Ray Dalio Calls for Investing in Gold Amid Troubling Times

The hedge fund kingpin says the allure of stocks will wane.

Hedge fund potentate Ray Dalio is a gold bug? Not quite, but he does recommend investing in the metal amid what he calls a coming “paradigm shift” in investing.

What the Bridgewater Associates chief means is that investors’ enthusiasm for stocks—the S&P 500 recently set a record—will wane because equity’s popularity will overstay its welcome and bring diminished returns ahead.

And certainly, gold has been nudging up since last August, amid the US-China trade tiff and some worrisome economic indicators overseas.

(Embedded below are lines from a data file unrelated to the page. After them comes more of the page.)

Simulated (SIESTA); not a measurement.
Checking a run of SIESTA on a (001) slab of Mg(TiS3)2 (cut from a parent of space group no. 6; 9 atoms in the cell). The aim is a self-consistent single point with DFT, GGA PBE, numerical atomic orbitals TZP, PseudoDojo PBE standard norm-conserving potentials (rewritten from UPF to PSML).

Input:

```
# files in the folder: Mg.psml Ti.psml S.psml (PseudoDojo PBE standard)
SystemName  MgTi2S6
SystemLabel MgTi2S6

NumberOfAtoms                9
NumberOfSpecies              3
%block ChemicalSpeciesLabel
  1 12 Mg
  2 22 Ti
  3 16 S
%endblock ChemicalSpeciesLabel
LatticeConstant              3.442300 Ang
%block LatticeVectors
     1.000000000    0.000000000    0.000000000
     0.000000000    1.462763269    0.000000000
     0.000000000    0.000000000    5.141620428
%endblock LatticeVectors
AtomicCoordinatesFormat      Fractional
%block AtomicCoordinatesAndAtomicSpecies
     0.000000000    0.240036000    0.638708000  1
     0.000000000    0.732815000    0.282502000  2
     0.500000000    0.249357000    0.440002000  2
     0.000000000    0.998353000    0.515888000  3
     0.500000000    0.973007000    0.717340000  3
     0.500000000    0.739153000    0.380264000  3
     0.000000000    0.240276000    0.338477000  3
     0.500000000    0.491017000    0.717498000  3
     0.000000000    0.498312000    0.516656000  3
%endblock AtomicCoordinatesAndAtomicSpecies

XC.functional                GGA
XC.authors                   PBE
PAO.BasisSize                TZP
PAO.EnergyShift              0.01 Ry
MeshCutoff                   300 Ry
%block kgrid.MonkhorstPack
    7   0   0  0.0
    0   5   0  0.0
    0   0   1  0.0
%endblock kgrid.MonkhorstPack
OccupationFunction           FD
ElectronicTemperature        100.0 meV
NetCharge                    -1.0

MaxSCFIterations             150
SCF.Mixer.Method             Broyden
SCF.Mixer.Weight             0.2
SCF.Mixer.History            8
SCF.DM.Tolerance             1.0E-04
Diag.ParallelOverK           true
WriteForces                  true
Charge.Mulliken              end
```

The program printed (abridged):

Buying gold makes sense, the founder and co-chief investment officer of the world’s largest hedge fund argued on LinkedIn, in light of brewing international conflict and a lack of suitable alternatives.

So an investment to favor, he wrote, is one that will “do well when the value of money is being depreciated and domestic and international conflicts are significant, such as gold.”

Historically, gold does well in times of trouble. That was the case during the financial crisis and its aftermath, when the gold price almost tripled from August 2007 to September 2011. Then, it peaked at $1,823 per ounce. It tumbled back to around $1,000 by 2015.

But since late last summer, the yellow metal has enjoyed a turnaround. Gold advanced to $1,428 from $1,176, a 21% increase. And Wednesday, when Dalio posted his LinkedIn piece, it rose 0.7%.

Indeed, people have piled into stocks because of interest rates since the 2008-09 financial crisis. The Fed seems to have halted and apparently will reverse its bid to push rates higher, owing to ebbing world economic growth.

Meanwhile, in Dalio’s estimation, the thrill soon will be gone from stocks. He didn’t say why, but forecasts are for ebbing earnings, which could remove the luster from equity.

Dalio’s views of the economy have run hot and cold over the past few months. Last fall, he warned of an impending recession, likely for 2020, and a lack of means to combat it, both by the low-rate-happy Federal Reserve and the too-indebted US consumer. But in March, he eased off that downbeat forecast due to the Fed’s halt on its campaign to hike interest rates.

“In paradigm shifts, most people get caught overextended doing something overly popular and get really hurt,” he wrote on LinkedIn Wednesday. “On the other hand, if you’re astute enough to understand these shifts, you can navigate them well or at least protect yourself against them.”